Threshing Days

The Hetland brothers, Krist, Rasmus, and Alfred acquired a threshing rig run by a steam engine.  During the threshing season, they took the machine and threshed for neighbors.  These brothers could spend hours talking of this adventure.

A cook car, drawn by horses, accompanied the rig.  In this small room on wheels, a woman or two cooked meals for the entire crew, at least 20 men.  They often moved at night so one person had to walk ahead with a lantern to guide the way.  In later years, the cook car was abandoned and the farmers had to feed the crew.  When this change took place, the farmers' wives tried to outdo each other by making the biggest and best meals.  The men enjoyed these wonderful meals with much talk and laughter.  The children of these families, of course loved everything about threshing time.  It was an exciting time and also one of neighborhood sociability - Both the men and women worked hard.  The women usually did the milking after the men took the horses from the barn in the morning.  They also tried to make sure the cows were milked before the men came home in the evening, as these many teams of horses took all the barn room.  Sometimes if the cows were left until the men came, the milking would have to be done out in the yard.  If the cow decided she wanted to graze while being milked, the person milking would just have to follow her around the yard until the milking was done!

During threshing time, a typical schedule was this: breakfast, 6 a.m.; Morning coffee, 9:30 a.m.; dinner, 12 noon; afternoon lunch 4 p.m. and supper, 7:30 p.m.  The women carried the lunches to the fields and served the men.  Some dinners were carried out to the fields to the part of the crew that kept the machines going.  These men kept the work going while the others went back to the house to eat, as they didn't want to shut down the machines.

One man was kept busy by hauling water for the steam engines.  At 5 a.m. this engine sounded off as a signal to the crew to get up and start the day of work.

The work in the field was exciting.  The men would take great pride in being able to make a straw pile that would stand graceful and shed the rain and snow.  It became a great art in accomplishing this piling up of straw as the machine separated the grain from the straw.  The grain would fall into horse-drawn wagons, pulled from the field and stored on the farm.  Every kernel of grain would have to be handled by a scoop shovel.

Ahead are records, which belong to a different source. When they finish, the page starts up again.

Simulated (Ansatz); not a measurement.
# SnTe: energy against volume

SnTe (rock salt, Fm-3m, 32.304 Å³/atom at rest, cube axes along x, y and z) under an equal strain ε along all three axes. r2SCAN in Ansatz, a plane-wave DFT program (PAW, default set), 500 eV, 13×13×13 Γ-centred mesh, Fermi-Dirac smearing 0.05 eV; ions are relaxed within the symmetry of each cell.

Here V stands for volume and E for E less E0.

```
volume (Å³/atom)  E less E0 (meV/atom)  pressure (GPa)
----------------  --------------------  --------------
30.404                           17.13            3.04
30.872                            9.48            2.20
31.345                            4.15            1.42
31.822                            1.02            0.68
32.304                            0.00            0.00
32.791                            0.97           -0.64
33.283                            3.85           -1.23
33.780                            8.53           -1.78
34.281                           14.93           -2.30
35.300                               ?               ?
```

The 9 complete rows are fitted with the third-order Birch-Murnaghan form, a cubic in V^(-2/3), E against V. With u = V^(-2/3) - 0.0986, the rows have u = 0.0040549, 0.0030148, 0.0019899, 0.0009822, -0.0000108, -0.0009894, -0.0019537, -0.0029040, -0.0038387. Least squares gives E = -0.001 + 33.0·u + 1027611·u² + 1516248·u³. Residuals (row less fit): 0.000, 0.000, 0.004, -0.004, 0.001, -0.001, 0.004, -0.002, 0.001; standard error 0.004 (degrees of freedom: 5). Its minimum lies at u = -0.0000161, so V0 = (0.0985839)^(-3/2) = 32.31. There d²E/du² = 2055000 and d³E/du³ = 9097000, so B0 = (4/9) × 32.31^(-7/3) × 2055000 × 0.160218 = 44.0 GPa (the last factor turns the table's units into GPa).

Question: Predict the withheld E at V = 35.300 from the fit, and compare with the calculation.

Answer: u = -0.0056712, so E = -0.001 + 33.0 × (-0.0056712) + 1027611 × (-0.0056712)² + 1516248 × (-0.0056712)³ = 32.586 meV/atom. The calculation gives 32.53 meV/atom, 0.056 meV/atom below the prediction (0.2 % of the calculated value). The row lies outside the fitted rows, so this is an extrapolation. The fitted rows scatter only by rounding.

Before the grain could be put through the threshing rig, it had been cut by binders.  As it was cut, the grain stalks had fallen to the ground in bundles tied with twine.  These bundles were picked off the ground by hand and made into shocks, 10 to 12 bundles per shock.  The shocking was done by the family or men who drifted in on boxcars.  These men would come up from the south looking for work.  They were usually found hanging around the streets or stockyards, where they slept and cooked their meals.  The farmer or boss of the machine would make a trip into town and secure as many workers as needed.

Many times the same men would come back to the same area year after year.  At night the workers would sleep in the haymows.  A washbasin and clean towels were placed in a shed or outside for the men to clean up.  Later, bunkhouses were built for the men.

When it rained, the whole crew stayed at the farm where they were threshing.  This would really deplete the potato patch and the oats and hay for the horses.  Incidentally, it was the oats they usually threshed first so they would have feed for their horses.

It was so exciting to see the men pitching the shocks of grain into the separator.  When the horse-drawn hayracks were emptied, they would dash back to the field to get another load.  There was usually competition for the largest load.  These loads would have to be loaded evenly or they would tip.  Sometimes the horses would decide that they were not going up to the separator and then there would be a runaway.

Alfred's son, Charles, continued threshing until the combines, which were far superior in efficiency, took over.  To those of us who remember this exciting time of threshing, a great deal has been lost. It now seems to be an operation that is nothing more than getting the grain harvested in the shortest possible time.  All the tense, exhilarating excitement of threshing is a thing of the past.